Saturday, June 16, 2012

Day 3 being socially inept

3 days.
3 days into this social... or i guess better put anti-social experiment and I cannot believe how difficult going cold turkey without Facebook actually is. I thought it wouldn't be that different but somehow it is.
Every time i open my computer up the first thing I do is look for the now erased bookmark for the site. Then I remember it isn't there anymore and set my focus to other websites of interest. Filling every spare minute with facebooking for years on end has taken a toll on how I view the internet.
I've noticed I've been a bit edgy, cranky even. I kind of blame that on lack of interaction with friends, because well, that was all the interaction with friends I got. Most of my friends are hundreds of miles away or have completely opposite schedules as me, or don't have the parental responsibilities so we never get to see each other. Shunning Facebook has really left me feeling like I'm stranded on an island. I feel like I don't know what to do with myself. I don't know what other activities to fill my time with. Video games have gotten tiresome, but I still play them more out of compulsion rather than enjoyment. TV shows feel like a worthless endeavor. I like watching movies, but watching them alone especially ones I have seen before takes the fun out of the movie going experience. Getting to enjoy the quirky, off-beat cinema that I love so much really only works when there is someone else around to talk/ make fun of said films.
I can ramble all day to myself about these movies but I'm not really one who talks simply for the enjoyment of hearing his own voice(contrary to how my blogging must make it seem).
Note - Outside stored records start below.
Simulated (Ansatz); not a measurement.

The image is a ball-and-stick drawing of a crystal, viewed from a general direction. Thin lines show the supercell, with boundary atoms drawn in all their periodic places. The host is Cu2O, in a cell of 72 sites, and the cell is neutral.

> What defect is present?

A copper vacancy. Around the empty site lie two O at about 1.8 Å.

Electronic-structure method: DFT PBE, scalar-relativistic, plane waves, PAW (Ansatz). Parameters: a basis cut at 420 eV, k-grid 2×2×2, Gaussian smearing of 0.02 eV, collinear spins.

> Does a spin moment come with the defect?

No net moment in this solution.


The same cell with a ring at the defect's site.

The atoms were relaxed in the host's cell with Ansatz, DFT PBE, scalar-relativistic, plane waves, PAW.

I know I can get out of the house to do so activites but in complete honesty, I have no desire to do anything in the Madison area. The few things I would like to do would be showing them to my daughter alas she is too young for her to get excited about. It would be just another place and she wouldn't have any idea of its possible significance. I have still a few years of waiting til I can share my favorite places with her.
There are only so many times you can walk up and down State Street and I've walked a mudhole in that path. For most of Wisconsin, Madison is a pretty big town but I feel like I've done just about anything worth doing around here atleast twice.

As of right now we are pretty broke so any fancy road trips are out of the question. I know fun is what you make it and I've got to accept what I have and what my limitations are and find joy in the small corners of life here in Madison but it's tough for a cynical prick like me.

Can a damn website really cause this much malaise? In our age of non personal or face to face interactions truly it does. If you are so use to an activity such as this being so woven into the fabric of your everyday life and you cut that part out, it leaves a gapping abyss in how you relate to friends and family. Not that I am going to go crawling back to using said website atleast for the time being.
I feel that this is a transition period and I am going to figure out how to reroute those passages of keeping up with those I care about, it shall just take some time and patience to find those alternative means of staying connected.

As of now I am trying to keep from giving in to my most cynical, misanthropic urges and outlooks. I know I've got to stay on the positive side of things and I also do know that I am making a positive change in my life and accept that this will be a rocky transition.
Just so long as I don't drive those closest to me insane while I get readjusted to like sans Facebook.
I think I've always been a technophile so I feel like I'm going back to the stone age by chopping off the roots of my online social life and that can make me very antsy.

Self-intropection aside for a moment, today I did take in a noon showing of Prometheus and I really enjoyed it. I'd heard mixed reviews, some because they were expecting much more of a direct correlation to the Alien franchise and some because they thought there should be less. Without exposing myself to spoilers ahead of time I went in knowing a basic premise and little else and I got my moneys worth. This film does live in the Alien universe but doesn't allow itself to have that same cramped claustrophobic aesthetic of Ridley Scott's earlier work.
It hit at some really good points about who are we as a species and what got us to where we are. Prometheus did have its scares and special effects so it wasn't all esoteric ideas on human life. It brought up interesting questions that are left wide open so I'd assume to pick up the story again. It wasn't without some of those "why are you doing that" moments those were minimal. I will also say that some of the themes were a bit played up slightly too obvious and others more shrouded in mystery than was needed.
This film was very beautiful as far as cinematography goes. Really a beauty to take in. There is a scene though at the very end I felt was a bit tacked on to wrap itself further into the Alien mythos than was needed in this film, a sequel that will no doubt happen could have been used to do that with greater affect.
All in all I really did like Prometheus and I'd recommend it even if it was a bit uneven from the first two-thirds and the last act but I'm already looking forward to if/when the story continues.

I was very happy to get out of the house on my own with a purpose, helped to plug up the holes of boredom which is always  welcomed.